They replied, moses permitted a husband to write a bill of divorce and dismiss her. But Jesus told them, because of the hardness of your hearts, he wrote you this commandment. For from the beginning of creation, God made them male and female. For this reason, a man shall leave his father and mother and be joined to his wife, and and the two shall become one flesh. So they are no longer two, but one flesh. Therefore, what God has joined together, no human being must separate in the house.

The disciples again questioned Jesus about this. He said to them, whoever divorces his wife and marries another commits adultery against her, and if she divorces her husband and marries another, she commits adultery. When Jesus is talking about divorce, the world the disciples lived in, where it was very easy for a man, especially to get a divorce from a woman by just simply writing a bill of divorce, handed her the paper, and she was cast out. Jesus wants to make clear to the disciples that he sees marriage differently. And what he wants everyone to experience is a kind of oneness that comes through a sacrament of ritual that he establishes where the person can feel a mysterious power within them that makes them sense, that anything they do, they’ve done to their partner, that there’s an unbreakable bond. And to be convinced of that is the goal of marriage.

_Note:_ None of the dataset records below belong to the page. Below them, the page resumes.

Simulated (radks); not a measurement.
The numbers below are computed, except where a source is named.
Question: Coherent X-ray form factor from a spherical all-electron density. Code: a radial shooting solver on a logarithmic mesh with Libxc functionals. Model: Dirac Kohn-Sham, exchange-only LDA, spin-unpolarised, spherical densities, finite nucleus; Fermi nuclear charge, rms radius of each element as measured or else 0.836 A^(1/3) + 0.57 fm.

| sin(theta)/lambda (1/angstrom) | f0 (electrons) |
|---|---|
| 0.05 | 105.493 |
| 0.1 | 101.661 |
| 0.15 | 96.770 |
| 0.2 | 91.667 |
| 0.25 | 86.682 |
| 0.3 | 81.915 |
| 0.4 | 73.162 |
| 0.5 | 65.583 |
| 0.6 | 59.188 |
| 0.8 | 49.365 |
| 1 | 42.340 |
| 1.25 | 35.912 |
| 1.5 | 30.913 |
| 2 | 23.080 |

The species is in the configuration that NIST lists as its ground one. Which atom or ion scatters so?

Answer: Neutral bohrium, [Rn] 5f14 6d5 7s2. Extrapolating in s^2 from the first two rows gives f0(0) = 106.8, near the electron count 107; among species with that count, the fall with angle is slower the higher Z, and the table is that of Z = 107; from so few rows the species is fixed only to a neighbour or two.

It’s not always understood, it’s not always accepted. And even Jesus himself gave some exceptions to divorce. And the beauty of his teaching is the simple truth that one is asked to go beyond human nature, participate in divinity within them, and continue to work through the difficulties of a marriage. I ask you to take a few moments to reflect upon the images of these stories. And then I will close with a prayer. Foreign the closing prayer.

Father, help us to trust in grace, the mysterious power that you share with us to accomplish the way in which we are asked to live in this world. And we ask this in Jesus name, Amen.